A Supreme Court case being argued this week could have significant implications for a decade-long religious liberty battle fought by the Little Sisters of the Poor.

The Supreme Court will hear oral arguments this week in Loper Bright Enterprises, Inc. v. Gina Raimondo, a case challenging the authority of the federal administrative state to dictate certain rules and regulations related to federal laws.

Herring Fishermen Bring Suit Against NOAA

The Cause of Action Institute, a legal advocacy group, says that the Loper case was brought by several herring fishermen challenging a rule that said they were liable for the cost of federal inspectors on their boats.

For decades, the Magnuson-Stevens Act (MSA) has “given the National Oceanic and Atmospheric Administration (NOAA) the authority to require monitors on commercial fishing boats,” Cause of Action says.

The MSA “explicitly requires the owners of certain classes of fishing boats to pay for their own monitors,” but herring fishermen are not included on that list. As a result, for years NOAA itself paid for the inspectors on herring boats.

However, recently NOAA “suddenly decided that the herring fishermen must now pay for the cost of third-party monitors.” A group of herring fishermen brought suit against the decision, arguing that their exclusion from the original list meant they should not be liable for those payments.

At issue in the case is what is known in U.S. administrative law as “Chevron deference,” stemming from the 1984 case Chevron U.S.A., Inc. v. Natural Resources Defense Council, Inc. The Legal Information Institute says that the case established “judicial deference given to administrative actions.”

Under this principle, federal agencies are often given considerable latitude in deciding how they will carry out and interpret federal laws, as NOAA is doing in the Loper case.

In a press release on Tuesday, Cause of Action Institute Executive Director James Valvo said the case “brings the livelihoods of family-operated fishing enterprises front and center, as their ability to fish herring is in jeopardy due to unlawful government overreach.”

“More precisely, these fishing families and businesses find themselves compelled to pay a government fee that lacks congressional authorization,” Valvo said. “This fee was imposed by the executive branch absent statutory authority, violating our Constitution’s separation of powers.”

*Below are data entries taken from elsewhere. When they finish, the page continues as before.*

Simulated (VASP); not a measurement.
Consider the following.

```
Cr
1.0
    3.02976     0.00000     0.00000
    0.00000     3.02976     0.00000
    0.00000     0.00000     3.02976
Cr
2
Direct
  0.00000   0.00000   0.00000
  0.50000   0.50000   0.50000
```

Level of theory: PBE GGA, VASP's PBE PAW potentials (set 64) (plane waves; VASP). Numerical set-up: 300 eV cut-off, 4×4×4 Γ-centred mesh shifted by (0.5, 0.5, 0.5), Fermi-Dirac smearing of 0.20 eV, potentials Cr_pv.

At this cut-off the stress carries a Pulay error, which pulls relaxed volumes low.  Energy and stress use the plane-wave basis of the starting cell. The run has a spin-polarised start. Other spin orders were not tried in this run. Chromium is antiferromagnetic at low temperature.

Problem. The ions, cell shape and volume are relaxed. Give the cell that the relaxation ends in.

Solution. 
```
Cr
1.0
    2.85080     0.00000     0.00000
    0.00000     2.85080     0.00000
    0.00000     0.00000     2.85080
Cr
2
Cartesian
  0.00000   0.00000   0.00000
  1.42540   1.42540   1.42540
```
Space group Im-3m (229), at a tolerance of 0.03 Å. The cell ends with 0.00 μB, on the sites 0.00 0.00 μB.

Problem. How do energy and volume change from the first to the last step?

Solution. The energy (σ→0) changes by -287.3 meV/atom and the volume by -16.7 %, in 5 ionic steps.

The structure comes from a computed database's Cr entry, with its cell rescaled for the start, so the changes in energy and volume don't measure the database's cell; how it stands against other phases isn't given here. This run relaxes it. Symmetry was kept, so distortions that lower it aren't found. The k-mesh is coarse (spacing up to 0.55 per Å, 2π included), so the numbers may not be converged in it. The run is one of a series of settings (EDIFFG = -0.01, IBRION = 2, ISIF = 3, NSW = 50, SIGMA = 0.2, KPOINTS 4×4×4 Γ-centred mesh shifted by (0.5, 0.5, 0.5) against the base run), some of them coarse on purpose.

Okay, so how are the Little Sisters involved?

Though the involvement of a group of Catholic religious would seem unlikely in a case such as this, the Little Sisters of the Poor are participants in the Loper case, with the nuns having filed a friend of the court brief last year in support of the fishermen.

The nuns noted that they have spent “a decade” fending off attempts to force them to comply with contraception mandates promulgated by the government.